The problem is as follows:
The figure from below describes a machine where a phone technician whose weight is $80N$ is standing over a flat platform which has a $30N$ of weight. If the system depicted is at equilibrium and the pulleys supporting the platform are of $10N$ each. Find the reaction modulus of the platform over the person.
$\begin{array}{ll} 1.&15N\\ 2.&25N\\ 3.&35N\\ 4.&45N\\ 4.&55N\\ \end{array}$
This particular problem has left me confused at where should I put the vectors to find the reactive force. I'm assuming that the pulleys in the top are held to a fixed support i.e a wall, therefore its weight will not make part of the analysis.

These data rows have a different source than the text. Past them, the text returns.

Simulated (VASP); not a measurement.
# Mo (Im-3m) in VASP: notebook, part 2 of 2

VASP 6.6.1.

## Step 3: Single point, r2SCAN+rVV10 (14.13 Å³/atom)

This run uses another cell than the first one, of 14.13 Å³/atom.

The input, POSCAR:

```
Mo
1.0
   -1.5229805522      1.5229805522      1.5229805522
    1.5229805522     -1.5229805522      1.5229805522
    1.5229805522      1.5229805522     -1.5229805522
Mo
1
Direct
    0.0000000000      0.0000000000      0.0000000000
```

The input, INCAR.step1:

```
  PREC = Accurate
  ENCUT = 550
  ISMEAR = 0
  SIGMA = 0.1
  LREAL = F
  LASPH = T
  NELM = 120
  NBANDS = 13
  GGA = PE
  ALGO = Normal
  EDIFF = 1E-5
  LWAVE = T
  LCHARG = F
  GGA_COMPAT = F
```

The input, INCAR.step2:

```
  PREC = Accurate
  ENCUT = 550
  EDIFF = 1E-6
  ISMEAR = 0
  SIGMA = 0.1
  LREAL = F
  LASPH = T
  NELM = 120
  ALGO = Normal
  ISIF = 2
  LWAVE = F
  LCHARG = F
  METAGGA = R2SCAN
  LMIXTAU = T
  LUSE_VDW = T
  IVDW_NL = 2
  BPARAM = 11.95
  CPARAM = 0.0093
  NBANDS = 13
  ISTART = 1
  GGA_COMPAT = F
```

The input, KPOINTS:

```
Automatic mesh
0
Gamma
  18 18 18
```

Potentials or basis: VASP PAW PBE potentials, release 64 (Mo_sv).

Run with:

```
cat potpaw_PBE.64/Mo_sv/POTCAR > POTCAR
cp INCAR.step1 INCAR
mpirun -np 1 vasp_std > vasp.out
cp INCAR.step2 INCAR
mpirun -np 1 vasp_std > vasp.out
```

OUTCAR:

But to me the problem is what to do with the reaction?. How can I find it?. I presume it is pointing upwards, but what it confuses me is how should I understand the situation where the man is pulling through the cable which is connected to the platform which serves as the base for him to stand.
Can somebody help me here?.
I attempted to put the vectors as indicated in the drawing from below. But I don't know how to go from there?.
Set up the equilibrium equations for the man, the platform and the pulley,
$$P_r + R = 80$$ $$P_l+P_r = 30 + R$$ $$ P_l = 2P_r + 10$$
where $P_l$ and $P_r$ are the left and right pulley pulls. Solve for the reaction to obtain $R=55$.